It starts getting more tricky when you need to detect cycling behaviour, when some tools might need to abort but do so gracefully, when you need to wait for something to complete while allowing other parts to continue, when you want to protect against too much usage after you hit certain thresholds, when you need to retry whatever, when you need to compact or truncate to maintain good context window and do so with the model in mind (kimi), when messages need to be structured in certain ways to handle various model capabilities, etc.
Pi.dev, Hermes and all the other I have seen do not do even half of the things I have enumerated above - not at least out of the box.
> I really don't mean to discourage anyone but I find that making your own harness is pretty complex process. We where very naive when we started, thinking this is just a loop, but then it turned out it has all kinds of nuances, edge-cases, things to be considered, etc.
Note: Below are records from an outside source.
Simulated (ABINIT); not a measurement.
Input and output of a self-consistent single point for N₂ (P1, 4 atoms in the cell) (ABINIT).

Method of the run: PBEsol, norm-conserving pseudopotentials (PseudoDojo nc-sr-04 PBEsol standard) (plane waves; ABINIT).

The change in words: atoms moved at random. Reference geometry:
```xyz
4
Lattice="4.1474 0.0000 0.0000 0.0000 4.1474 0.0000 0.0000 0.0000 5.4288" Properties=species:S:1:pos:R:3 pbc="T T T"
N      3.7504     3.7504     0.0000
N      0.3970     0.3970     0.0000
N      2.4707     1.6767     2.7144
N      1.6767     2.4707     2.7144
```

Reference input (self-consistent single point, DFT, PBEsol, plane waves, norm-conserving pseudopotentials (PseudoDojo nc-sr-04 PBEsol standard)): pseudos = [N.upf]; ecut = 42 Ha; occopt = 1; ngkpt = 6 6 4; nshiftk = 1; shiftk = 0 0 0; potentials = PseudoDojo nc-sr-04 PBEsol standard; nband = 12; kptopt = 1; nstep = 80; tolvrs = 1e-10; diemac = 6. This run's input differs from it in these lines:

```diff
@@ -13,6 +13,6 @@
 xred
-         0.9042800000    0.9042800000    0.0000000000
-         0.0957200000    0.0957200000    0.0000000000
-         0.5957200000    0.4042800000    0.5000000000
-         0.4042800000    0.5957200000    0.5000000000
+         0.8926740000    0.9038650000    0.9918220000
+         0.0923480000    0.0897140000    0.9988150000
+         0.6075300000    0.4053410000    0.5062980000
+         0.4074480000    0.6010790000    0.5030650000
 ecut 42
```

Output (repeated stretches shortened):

I'd be interested in your harness if its open source, please share some more resources
> Pi.dev, Hermes and all the other I have seen do not do even half of the things I have enumerated above - not at least out of the box.
Interesting that they don't do these things out of the box, do you still have some ideal setup then though? Like Pi.dev + X/Y/Z thing which can make things work close enough to ideal.
Because although our conversation is interesting, I feel like I am unable to take any enforcable action and I might default back to opencode. So I would love if you could talk more about it.
I am not saying that they do not work.
What I am saying is that they do not handle many things that we handle internally and yes our code is not open source so I have the luxury to compare notes without revealing much how we do things... sorry about this.
The reason opencode and pi.dev are not handling a lot of the edge-cases is because they are primarily designed to run in a constraint mode with some level of human intervention assumed and while you can certainly make them run in yolo mode I don't believe this is most of their usage. OpenClaw is like that but then look at the code behind it - it is enormous. Most of it is mysterious to me.
Our tool is my bio. But for open source opencode and pi.dev are the best and most widely used.
Personally I prefer my harness to be open source. So Opencode/pi.dev seem the best for me.
I suppose that as your original comment mentioned Kimi being a nice model with a good harness, My personal opinion suggests for me saying that Kimi with opencode might make it competent model too. Although currently I just use the model provided by default on opencode and I have found it to be competent for small codebases itself, although you definitely have to ask it to git/jj.
The Opencode default model consensus seems to be GLM 4.6 and Kimi 2.6 is definitely much more competent model
I think that tools like Opencode might continue getting better too given its open nature if/as the harness itself turns out to be the most valued piece for a model's competence as you suggested, so I am betting on Opencode and I really appreciated this discussion we had as It was great to know insider insights and I wish you good luck for your product!